I think turning off body cameras without permission should mean an automatic dismissal from the police force.
If they actually turn it off, I agree.
The problem is twofold:
1) Current power supplies are too big to support recording for a whole shift and then some. In practice cops turn on their cameras at an incident. Mistakes will be made. I believe this could be addressed but it would require new cameras. Put transmitters (say, bluetooth) in police cars that tell the camera to shut up. Lose the signal, the camera comes on--ideally, make it come on 20 seconds before it loses the signal. (No, you don't need time travel. You can actually run the camera all day with current batteries, the limit is in storing it. Leave the camera running and encoding the video but throw it away when you run out of memory. When you turn on the camera that encoded video is written out. This is nothing novel, that's how parked incident recording in dashcams works.)
2) There are times cameras should be turned off. Think a cop is going to be welcome in a public bathroom with their camera running? And there are plenty of things a cop rolls up on that recording probably shouldn't be done. They need to be able to turn off the camera in such cases. There will be occasional cases where the situation changes. (They roll up on a naked rape victim, while investigating it turns out the rapist was hiding rather than gone.)
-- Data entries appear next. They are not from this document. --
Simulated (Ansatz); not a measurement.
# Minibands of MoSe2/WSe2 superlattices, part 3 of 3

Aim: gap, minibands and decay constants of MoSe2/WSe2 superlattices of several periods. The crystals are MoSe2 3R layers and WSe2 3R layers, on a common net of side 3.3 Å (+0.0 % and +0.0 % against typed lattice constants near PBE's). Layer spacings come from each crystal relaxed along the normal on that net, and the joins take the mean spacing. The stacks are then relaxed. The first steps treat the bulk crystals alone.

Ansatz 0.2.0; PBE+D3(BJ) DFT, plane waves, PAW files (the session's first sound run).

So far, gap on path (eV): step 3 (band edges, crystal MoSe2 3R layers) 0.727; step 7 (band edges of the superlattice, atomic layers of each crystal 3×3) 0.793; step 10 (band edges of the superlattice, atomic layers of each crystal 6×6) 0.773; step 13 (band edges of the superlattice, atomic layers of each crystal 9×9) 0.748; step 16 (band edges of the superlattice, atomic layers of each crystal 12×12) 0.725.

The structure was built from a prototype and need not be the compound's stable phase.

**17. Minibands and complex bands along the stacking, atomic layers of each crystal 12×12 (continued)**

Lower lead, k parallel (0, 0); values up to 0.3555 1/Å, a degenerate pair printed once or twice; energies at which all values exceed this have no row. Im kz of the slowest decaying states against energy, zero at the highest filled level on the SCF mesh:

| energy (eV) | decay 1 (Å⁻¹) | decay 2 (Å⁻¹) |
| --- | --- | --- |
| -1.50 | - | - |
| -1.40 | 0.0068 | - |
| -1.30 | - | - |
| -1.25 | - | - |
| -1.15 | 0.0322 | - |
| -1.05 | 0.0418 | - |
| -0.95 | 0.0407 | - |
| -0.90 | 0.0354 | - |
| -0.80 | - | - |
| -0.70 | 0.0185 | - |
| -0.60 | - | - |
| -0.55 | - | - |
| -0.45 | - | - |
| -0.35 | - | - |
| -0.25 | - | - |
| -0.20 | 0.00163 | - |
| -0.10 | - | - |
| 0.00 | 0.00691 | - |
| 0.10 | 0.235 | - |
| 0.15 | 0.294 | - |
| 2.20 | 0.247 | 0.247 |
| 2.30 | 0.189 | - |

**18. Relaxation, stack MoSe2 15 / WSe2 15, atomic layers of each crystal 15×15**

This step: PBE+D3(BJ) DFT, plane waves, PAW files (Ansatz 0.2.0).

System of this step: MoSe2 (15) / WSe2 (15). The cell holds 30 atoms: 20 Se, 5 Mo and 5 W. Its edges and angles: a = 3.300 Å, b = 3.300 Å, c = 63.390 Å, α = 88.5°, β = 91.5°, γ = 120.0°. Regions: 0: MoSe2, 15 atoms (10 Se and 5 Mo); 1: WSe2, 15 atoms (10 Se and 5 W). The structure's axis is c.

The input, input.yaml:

1: backbuffers are great. Current body cams should have them. Older cameras before the bodycams era did.
2. Put the big fucking babies in diapers for all I care. The camera stays on. And activate storage dump on many events: getting out the car, drawing the weapon, drawing the pepper spray, getting a call.
I don't think you understand my point #2. It's situations where others would object to the cameras that I'm talking about. And there's no practical storage dump like you envision--that takes too much bandwidth.